Five cities, two MLS expansion opportunities; let’s rank the contestants
The race for MLS expansion slots is always fluid, and the darn thing can swing mightily on very little notice.
But for now there seem to be five cities in the running to become MLS clubs Nos. 23 and 24.
In reality, it seems that Atlanta has a big lead on the field, which means there is probably, realistically, just one opening. Not only is Atlanta the largest TV market not currently represented in MLS, the ownership group has ample financial heft, and this MLS push into the American southeast still seems to have legs.
Based on Don Garber’s latest public thoughts, gathered during Thursday’s conference call as the MLS commissioner went over the Chivas USA transfer, and also based on no small amount of guesswork and conjecture, here’s what it looks like in terms of chances, best to worst:
1. Atlanta: MLS owners seem bullish on this one – and ultimately, it’s the owners making big decisions, not necessarily Garber and other league suits in New York. Atlanta’s efforts are all about Atlanta Falcons owner Arthur Blank and his plans for a domed stadium downtown. (Yes, another dome, which probably means more artificial turf. Sigh.)
2. Minnesota: There are two potential scenarios here, one similar to Atlanta’s and another to build a soccer ground downtown, near where Major League Baseball’s Twins play. Atlanta (8th) is the largest TV market among this field, but this is the next largest at No. 15.
3. Sacramento: Sacramento’s Republic FC will soon debut in USL Pro, and team officials, along with substantial regional support, are driving aggressively toward a goal of getting promoted to MLS.
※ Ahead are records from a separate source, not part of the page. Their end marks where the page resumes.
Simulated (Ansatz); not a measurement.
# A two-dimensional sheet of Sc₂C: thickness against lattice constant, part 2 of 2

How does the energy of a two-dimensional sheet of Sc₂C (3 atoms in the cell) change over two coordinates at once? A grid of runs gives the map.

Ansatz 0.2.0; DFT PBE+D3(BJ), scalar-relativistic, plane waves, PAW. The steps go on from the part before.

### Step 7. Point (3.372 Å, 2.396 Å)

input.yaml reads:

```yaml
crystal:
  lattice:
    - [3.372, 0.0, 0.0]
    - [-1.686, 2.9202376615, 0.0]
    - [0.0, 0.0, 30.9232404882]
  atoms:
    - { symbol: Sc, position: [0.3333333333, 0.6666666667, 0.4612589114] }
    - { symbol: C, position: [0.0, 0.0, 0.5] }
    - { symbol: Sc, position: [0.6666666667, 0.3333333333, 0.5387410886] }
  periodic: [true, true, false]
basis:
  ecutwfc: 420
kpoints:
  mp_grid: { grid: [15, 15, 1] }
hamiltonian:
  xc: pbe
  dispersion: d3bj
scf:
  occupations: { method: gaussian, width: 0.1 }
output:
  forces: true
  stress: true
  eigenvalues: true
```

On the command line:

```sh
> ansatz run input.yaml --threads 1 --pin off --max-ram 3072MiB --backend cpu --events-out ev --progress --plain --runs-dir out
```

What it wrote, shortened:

4. San Antonio: A third team in Texas might seem unlikely, given the lack of a footprint in other areas of the country. But city officials have worked toward the goal for years and keep gaining traction. A recently opened, 8,000-seat soccer stadium for the San Antonio Scorpions certainly doesn’t hurt.
5. San Diego / St. Louis: Ok, this is cheating. I promised five … and weaseled out with six. Thing is, both are attractive markets, although for different reasons, but neither has a lead on the kind of ownership this thing would take, so it’s all theoretical anyway.